Japanese Lesson – Learning Kanji 001

Hello Everyone,

This lesson is the first lesson in our Learning Kanji series.  Let’s make your first step on the path to this long and fabulous journey!

Note: The kanji series of articles assumes that you already know both hiragana and katakana. If you don’t have a clue of what they are, or your memory is not that fresh on the subject, I suggest you have a look here: Introduction to hiragana and katakana

Introduction

I already introduced kanji in our article on the Japanese writing system, and therefore I will only state here elements of importance for learning Kanji.

Learning kana, as we have seen, consists in learning 3 things:

  • The shape in order to be able to recognize the character when we see it,
  • The sound in order to be able to recognize the character when we hear it, and pronounce it ourselves,
  • And the stroke order so that we can reproduce the character.

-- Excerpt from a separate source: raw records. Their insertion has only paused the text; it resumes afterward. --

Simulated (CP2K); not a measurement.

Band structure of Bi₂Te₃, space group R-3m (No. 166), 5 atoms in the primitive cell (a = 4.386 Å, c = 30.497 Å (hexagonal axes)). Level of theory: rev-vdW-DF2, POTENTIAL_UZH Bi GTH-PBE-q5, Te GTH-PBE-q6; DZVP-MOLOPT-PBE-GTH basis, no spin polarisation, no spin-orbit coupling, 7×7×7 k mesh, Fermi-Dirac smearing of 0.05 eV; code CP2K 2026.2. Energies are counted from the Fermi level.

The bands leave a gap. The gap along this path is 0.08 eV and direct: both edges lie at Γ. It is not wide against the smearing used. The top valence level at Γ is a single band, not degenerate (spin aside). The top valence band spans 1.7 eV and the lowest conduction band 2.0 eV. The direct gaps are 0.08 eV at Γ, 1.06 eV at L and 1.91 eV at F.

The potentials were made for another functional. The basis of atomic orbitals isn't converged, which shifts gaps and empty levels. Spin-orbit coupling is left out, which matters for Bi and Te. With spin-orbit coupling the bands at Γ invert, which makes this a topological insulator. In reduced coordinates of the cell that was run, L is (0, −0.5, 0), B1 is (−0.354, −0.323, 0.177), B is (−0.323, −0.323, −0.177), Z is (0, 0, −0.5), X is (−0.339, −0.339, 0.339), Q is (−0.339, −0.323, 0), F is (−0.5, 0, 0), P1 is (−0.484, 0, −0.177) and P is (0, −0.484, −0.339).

Learning kanji, well… takes this to another level:

  • The principles related to the shape and stroke order will get a tad more complex as many kanji have between 6 and 16 strokes, and quite a few go beyond (but some do also stay below).
  • Where it gets really tricky is for the sound/reading. Where a kana represents a single letter or a syllable, one kanji can have multiple pronunciations, ranging from a simple letter or syllable to a full word. And some of these pronunciatons are shared between multiple kanji which can make it sometimes challenging to identify which kanji to use for a word. To be exhaustive, there can exist up to  four types of reading for a kanji:
    • onyomi: use of kanji Chinese pronunciation to build Japanese words,
    • kunyomi: use of kanji for its meaning, with a Japanese pronunciation,
    • jukujikun: a special reading of a word, neither based on the onyomi or kunyomi. You will soon have some examples.
    • nanori: special reading of a kanji in first or last names… These will make the object of specific articles and will not be addressed here.
  • And last but not least, kanji comes with a new element: meaning. A kanji can represent one or multiple concepts (object, fact, sentiment…). I stress here the word concept, because you have to be aware that your native language and the Japanese language may have evolved separately for hundreds or thousands year, and the translations which are given to kanji are generally attempts to match some word you know with the idea brought by a foreign word, and if it may sometimes match perfectly, most of the times it will be an approximation. Looking at the concept behind a kanji will greatly help you in approaching its true meaning and understanding the Japanese mindset.

Learning kanji

Now, with all these points in mind, what is the best approach to learning kanji? Well, all will be depending on you (yes, that may ,not be the answer you were waiting for ^^).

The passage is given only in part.